I have written a program that, if it was run on say your average supercomputer, would run very similarly to my initial multiple ant program except with a twist. When an ant lands on a coloured cell the cell won't revert to being white, it will instead turn a darker shade of the colour it currently is. To ensure this doesn't result in ants going in circles I have written it so that the cell alternates between being classed as 'coloured' or 'white' in the classical Langton's Ant sense.
I came up with this particular idea on a bus journey a couple days ago, when I realised that some of the patterns that have been cropping up are in their own way quite beautiful. I think this new iteration will result in some spectacular images.

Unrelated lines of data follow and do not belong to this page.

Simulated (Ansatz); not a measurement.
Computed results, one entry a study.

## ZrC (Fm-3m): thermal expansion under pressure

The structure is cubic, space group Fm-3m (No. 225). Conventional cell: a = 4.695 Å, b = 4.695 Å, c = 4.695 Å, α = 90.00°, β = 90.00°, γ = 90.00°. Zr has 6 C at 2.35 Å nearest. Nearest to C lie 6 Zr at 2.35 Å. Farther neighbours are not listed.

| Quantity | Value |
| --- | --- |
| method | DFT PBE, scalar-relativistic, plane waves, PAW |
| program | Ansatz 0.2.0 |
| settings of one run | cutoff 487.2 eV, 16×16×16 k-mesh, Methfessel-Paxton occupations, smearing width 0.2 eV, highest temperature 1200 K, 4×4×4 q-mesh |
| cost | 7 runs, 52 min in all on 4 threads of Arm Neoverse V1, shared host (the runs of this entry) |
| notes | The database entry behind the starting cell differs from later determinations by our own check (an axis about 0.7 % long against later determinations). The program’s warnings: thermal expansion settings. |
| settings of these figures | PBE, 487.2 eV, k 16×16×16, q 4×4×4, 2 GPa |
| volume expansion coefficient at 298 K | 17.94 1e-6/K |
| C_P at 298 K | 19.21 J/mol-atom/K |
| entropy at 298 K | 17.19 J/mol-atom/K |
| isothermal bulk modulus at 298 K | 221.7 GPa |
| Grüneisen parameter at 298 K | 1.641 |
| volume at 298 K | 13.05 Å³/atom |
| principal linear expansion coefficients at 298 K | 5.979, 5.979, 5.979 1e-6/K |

A quick update on the developing maturity of my code:
- I have rediscovered For...Next loops. I am now saving about 5 minutes on each bit of code, as I don't need to go back at the end and find the counter=counter+1 that I have missed out. For...Next loops work by taking a number equal to some specified lower bound, running a piece of code with that number and then incrementing the number until the number equals some specified upper bound. Do While loops take a number and keep running the code while the number meets some condition, say being less than or equal to some specified upper bound. So they are virtually the same, except in a Do While loop you need to manually increment the number each time the code runs, which is a little bit tiresome when you have twenty of them.
- I have moved all of my colours into Hex, meaning I can get a much bigger range of colours. Read bigger as 300,000 times bigger.
And now finally we get to the reason I don't have anything juicy for you tonight...
The code I wrote tried to create a 22.8GB variable. Yes, a variable nearly 4 times larger than Skyrim. AND it was trying to create it in RAM. The thing is, I know exactly how to get around this as I did it that way in all of my previous code. I just happened to try something new and it has backfired spectacularly. The error was so big that instead of bringing up a basic error message Windows took control, fired off an error report to whomever those actually go to and restarted Excel. That has never happened to me before.
I will sort this all out tomorrow, by which time my computer will either have calmed down or comitted itself.